After having resided nearly eight months at a public Hotel, we are at length settled in house or rather apartments of our own—We have hitherto been very uncomfortably, and not very suitably lodged; we have now more conveniences, but are so much straitened for room that Mr: Everett and Mr: Gray have been obliged to take separate lodgings in another house—Mr. John S. Smith was here between two and three months, and about three weeks since, went upon a tour to Moscow—He proposes to return in about six weeks hither; and in the Autumn to proceed to France or England, if our relations with those Countries will permit Americans to visit them.

The intercourse between these Country and France, is regular by the mails which pass twice a week. That with Austria and Sweden which had been interrupted by the War, has been renewed since we arrived here—But with England it is almost entirely cut off. The English Packets which in time of Peace ply between Harwich and Helvoetsluys had been kept going from Yarmouth to Gottenburg, untill within these few weeks—But as British vessels are now excluded from the Ports of Sweden, and as Gottenburg is blockaded by a British fleet, that source of Communication is interrupted, and we have now scarcely any accounts from England, except by the way of France—The direct intercourse between France and England is very great, and daily increasing.

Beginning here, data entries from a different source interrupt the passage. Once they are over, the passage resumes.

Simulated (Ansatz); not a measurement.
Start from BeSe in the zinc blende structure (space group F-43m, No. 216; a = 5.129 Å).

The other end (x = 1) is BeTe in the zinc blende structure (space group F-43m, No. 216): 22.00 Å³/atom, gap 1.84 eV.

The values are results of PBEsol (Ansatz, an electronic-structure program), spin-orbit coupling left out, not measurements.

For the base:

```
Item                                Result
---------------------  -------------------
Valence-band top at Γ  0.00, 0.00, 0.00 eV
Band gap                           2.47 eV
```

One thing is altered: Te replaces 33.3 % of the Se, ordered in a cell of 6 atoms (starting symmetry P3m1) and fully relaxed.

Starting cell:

It is now understood that Mr; Pinkney has not succeeded in effecting any arrangement of our affairs with the Marquis of Wellesley—Sir James Saumarez allows no American or other vessels, without British licences to pass, to or from any Port from which the British flag is excluded. He has already turned away, and endorsed the Papers of several American vessels, bound to this place—But this had been the effect of new orders received from England since the appointment of one Mr: Yorke, as first Lord of the Admiralty in England—A man who has of late become very very noted or very notorious; and who appears to be one of the chief pillars of the present Administration.

We are expecting to hear from day to day, of a great Battle in Spain; and the continuance of the War, or the restoration of Peace is supposed to depend upon its event—Spain and Portugal, are the only remaining parts of the European Continent, which furnish a pretext for continuing the War, on the part of England; but there is so much internal fermentation in that Country just now, that her Government, may very probably find it necessary to maintain at all hazards a foreign War, to preserve Peace within her own island—With regard to commerce the two parties have already come to an arrangement de facto, which suits the purpose of both—All neutrality and neutral trade, is by is by common consent of the belligerents annihilated—The British, at settled prices grant licences to any flag, French as well as any other, which are respected by her Navy—The Emperor Napoleon gives licences, to any flag, English as well as any other, which are respected by all his subordinate authorities—All other commerce is proscribed, and under these double hands the commerce between the British Islands and the Continent of Europe is now carried on to an extent by and that of the most active and prosperous times of Peace—France and England both raise a large revenue, from their licences, which ultimates as a tax upon the consumption of the Articles circulating by this new method of trade. The People of Europe pay this tax with a good grace, and according to all appearances our Countrymen, are prepared to pay it in like manner.

I know not any news that it would be possible for me to give you from this place, unless it should be of the War between Russia and the Turks—This is an object extremely interesting here—But I do not suppose you would take much concern in a detail of the progress of the Russian arms–I was summoned last week to a Te Deum at the Imperial Chapel, on account of the glorious victories of General Kamensky, and the defeat of the Seraskier Peglivan.—The said Seraskier it seems was taken together with the fortress of Bazargik and about 1600 Men, a remnant of 10,000 by storm, the eight thousand and odd hundred other Turks ofthe garrison were cut to pieces in the process of the capture—Te Deum laudamus—For the loss of Russians in this atchievement, did not exceed in killed and wounded, seven hundred men—Silestria surrendered without waiting to be stormedµIf you never heard the names of these places before, look for them upon a map—Eight thousand and some hundreds of valiant Turks were butchered in the first of them, for which but eight days since I heard Christian Priests & Princes give solemn thanks to God—

Ever affectionately your’s


MHi: Adams Papers, Fourth Generation.